1/4 tsp pink Himalayan salt

Juice of 1 lemon

15g dill

3 tbsp olive oil

2 courgettes, pre-spiralized

2 eggs

1 tbsp apple cider vinegar (for poaching egg)

1 tbsp harissa paste

1 tbsp water

 

Optional garnish: Chilli, sesame seeds and chopped dill

 

Method

Defrost the peas by placing them into a bowl and pouring some boiling water over the top. Leave to sit for 2 minutes and then sieve.

Put the defrosted peas, pink Himalayan salt, lemon juice, dill and olive oil into a blender or food processor and blend until a chunky mixture forms.

Mix the pesto through your pre-spiralized courgettes and put onto a plate.

Boil a pan of water and add 1 tbsp apple cider vinegar. Bring to a low simmer and crack both eggs into the water.

Leave to cook for 2 minutes and take out.

Serve the poached eggs over the courgettes.

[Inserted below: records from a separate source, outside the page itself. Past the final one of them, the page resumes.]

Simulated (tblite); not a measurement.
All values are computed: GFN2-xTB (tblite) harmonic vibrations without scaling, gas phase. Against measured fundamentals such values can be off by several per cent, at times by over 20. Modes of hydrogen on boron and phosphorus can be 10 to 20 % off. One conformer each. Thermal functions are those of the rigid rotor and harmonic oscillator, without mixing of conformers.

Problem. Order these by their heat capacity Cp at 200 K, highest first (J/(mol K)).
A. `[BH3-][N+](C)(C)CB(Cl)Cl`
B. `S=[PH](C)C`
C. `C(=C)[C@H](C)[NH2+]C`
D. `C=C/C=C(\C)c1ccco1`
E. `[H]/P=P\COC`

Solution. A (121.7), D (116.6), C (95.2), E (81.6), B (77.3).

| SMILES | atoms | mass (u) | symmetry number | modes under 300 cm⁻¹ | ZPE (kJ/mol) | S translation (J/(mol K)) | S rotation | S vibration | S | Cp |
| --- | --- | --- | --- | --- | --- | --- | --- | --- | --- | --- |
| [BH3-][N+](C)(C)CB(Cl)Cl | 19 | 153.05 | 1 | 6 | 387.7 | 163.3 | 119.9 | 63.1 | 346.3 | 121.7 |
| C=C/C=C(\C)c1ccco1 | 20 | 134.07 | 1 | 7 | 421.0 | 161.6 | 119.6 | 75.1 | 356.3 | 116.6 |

Loosen the harissa paste with 1 tbsp water and drizzle over the top of the egg and serve with optional garnish.

 

Note:

If you are keeping one portion for the next day, do not mix the pesto through the courgette as it will get too wet. Just mix before you eat.

If you want to pre-poach your egg to take with you to work, after taking out of the water, put into freezing cold water it will keep the yolk runny and fresh. Or you can have boiled eggs instead as these are easier to transport.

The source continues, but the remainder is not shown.